Impact of climate change for FMs: What’s good, what’s bad, and what we can do

This article originally appeared in the March/April 2023 issue of FMJ

by John McGee & Eric Teicholz — After almost two years of negotiation, U.S. President Joe Biden signed the US$430 billion Inflation Reduction Act (IRA) in August of last year. When factoring in the private capital needed to meet the IRA’s cost-matching requirements, the investment in clean energy becomes much greater. The IRA is the most significant legislation related to climate control ever passed in the United States.

FMJ 2023 March April Climate Change for FM

Image courtesy of FMJ

The goal of the IRA is to reduce greenhouse gas emissions by 40 percent below 2005 levels, and to accomplish this goal within the next eight years. A core supporting goal is to transform and improve the built environment.

The bill contains a variety of environmental policies, climate programs and tax credits with the goal of improving the impact of buildings on the environment. Many of the bill’s components will likely have a significant impact on facility management.

In the past, organizations were only minimally reimbursed for activities related to energy efficiency, undertaken with sustainability and climate change in mind; therefore, such measures were not cost effective. The IRA’s strategy is to provide incentives to make such investments cost effective and improve the ROI for smart buildings.

The IRA accomplishes these transformative goals primarily in the following ways:

  • Through tax credits and rebate programs that amount to more than US$50 billion for clean energy practices aimed at increasing energy efficiency. These programs include incentives associated with electric vehicles, renewables and carbon capture and storage.
  • Through state and city government support — amounting to US$30 billion for greenhouse gas reduction programs.
  • Through funds intended to lower embodied carbon in building materials and establish carbon labeling for construction materials.
  • And of interest to FMs, through support of the Energy Efficient Commercial Building Tax Deduction, the increase of tax credits for on-site carbon capture projects.

The IRA is still in its infancy, and regulations must be passed before the total impact of this landmark bill can be felt. Discussions are being held at the federal, state and local levels and hundreds of billions of dollars are at stake.
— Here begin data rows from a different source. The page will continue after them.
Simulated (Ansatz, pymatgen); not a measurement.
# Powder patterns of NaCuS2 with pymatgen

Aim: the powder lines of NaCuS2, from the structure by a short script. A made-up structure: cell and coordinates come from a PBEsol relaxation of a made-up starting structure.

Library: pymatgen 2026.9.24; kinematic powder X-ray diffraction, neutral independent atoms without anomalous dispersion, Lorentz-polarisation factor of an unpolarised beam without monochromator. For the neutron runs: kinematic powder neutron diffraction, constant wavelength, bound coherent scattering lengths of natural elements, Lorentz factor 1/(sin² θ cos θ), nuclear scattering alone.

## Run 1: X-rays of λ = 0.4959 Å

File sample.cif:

Concerns: Hurdles Potentially Slowing IRA’s Core Objectives

Below are issues that will directly impact the timing and impact of the various components of the IRA:

Supply Chain and Electric Vehicle Issues

There is US$97 billion in the IRA for support of transportation electrification, which would go a long way toward the decarbonization of the transportation sector. Increasing the number of electric vehicles (EVs) is key to lessening the demand for fossil fuels. To support this, the IRA requires the return/control to the U.S. of the value chains that support the accomplishment of its goals. For example, a US$7,500 maximum tax credit for EVs would go only to auto companies able to demonstrate that their value chains are based in the U.S.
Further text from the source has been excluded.